Development Methodologies

Modern software is a very unique art form that is similar to creative writing, yet different in scale, volume, and the number of people that must work together to produce it. Imagine a fiction 100 times larger than the encyclopedia (yes, a fiction) and written by 500 authors. Not only the story needs to be compelling and the style consistent, there is also essentially zero tolerance on errors in spelling, punctuation, gramma, or word usage.

So called software methodology exist mostly to deal with “programming in the large” — that a large number of people must collaborate to do software. If we only employ small teams, then the methodology is no longer an interesting concept.

Few software company can afford the pace of George R.R. Martin.

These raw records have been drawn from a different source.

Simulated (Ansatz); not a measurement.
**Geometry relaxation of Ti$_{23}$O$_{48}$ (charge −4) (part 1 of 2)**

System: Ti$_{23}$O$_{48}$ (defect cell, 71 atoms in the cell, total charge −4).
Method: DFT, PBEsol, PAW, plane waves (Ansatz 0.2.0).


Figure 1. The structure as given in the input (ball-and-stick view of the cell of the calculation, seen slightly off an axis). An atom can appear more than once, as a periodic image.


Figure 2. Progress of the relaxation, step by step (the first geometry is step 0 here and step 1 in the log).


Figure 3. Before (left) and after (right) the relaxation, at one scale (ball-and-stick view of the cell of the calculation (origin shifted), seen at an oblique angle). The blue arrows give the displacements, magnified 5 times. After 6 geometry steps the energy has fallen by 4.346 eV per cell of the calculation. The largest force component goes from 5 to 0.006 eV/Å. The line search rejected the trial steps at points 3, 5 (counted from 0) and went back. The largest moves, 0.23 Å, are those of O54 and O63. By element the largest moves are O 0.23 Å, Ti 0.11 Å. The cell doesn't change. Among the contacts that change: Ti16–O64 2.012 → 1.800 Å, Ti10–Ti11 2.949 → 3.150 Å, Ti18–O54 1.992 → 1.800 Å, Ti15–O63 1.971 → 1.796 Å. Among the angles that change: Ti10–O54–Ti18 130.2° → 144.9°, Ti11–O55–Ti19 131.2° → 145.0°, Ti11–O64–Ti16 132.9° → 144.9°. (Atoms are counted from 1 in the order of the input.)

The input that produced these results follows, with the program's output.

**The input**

With the goal of selling for money, instead of a single fiction that large, what if we change to 500 short-stories that are related in plots. Each independent author will announce his/her plot idea and characters before he/she start and proceed to write the story without more interaction to others. The new story will become part of the big story to make it richer and deeper. It can also become the basis for more short stories to follow.

Oh, at anytime, we can choose to re-write or even remove one or more of the short-stories. Either the original authors were not creative enough, or the sub-plots do not fit the whole anymore.

I am now part of this “methodology experiment” by being in charge of several short-stories whose plots are tighter related. My authors are bright and the plot ideas are good. Let’s see if we can publish faster with this unique way of developing software.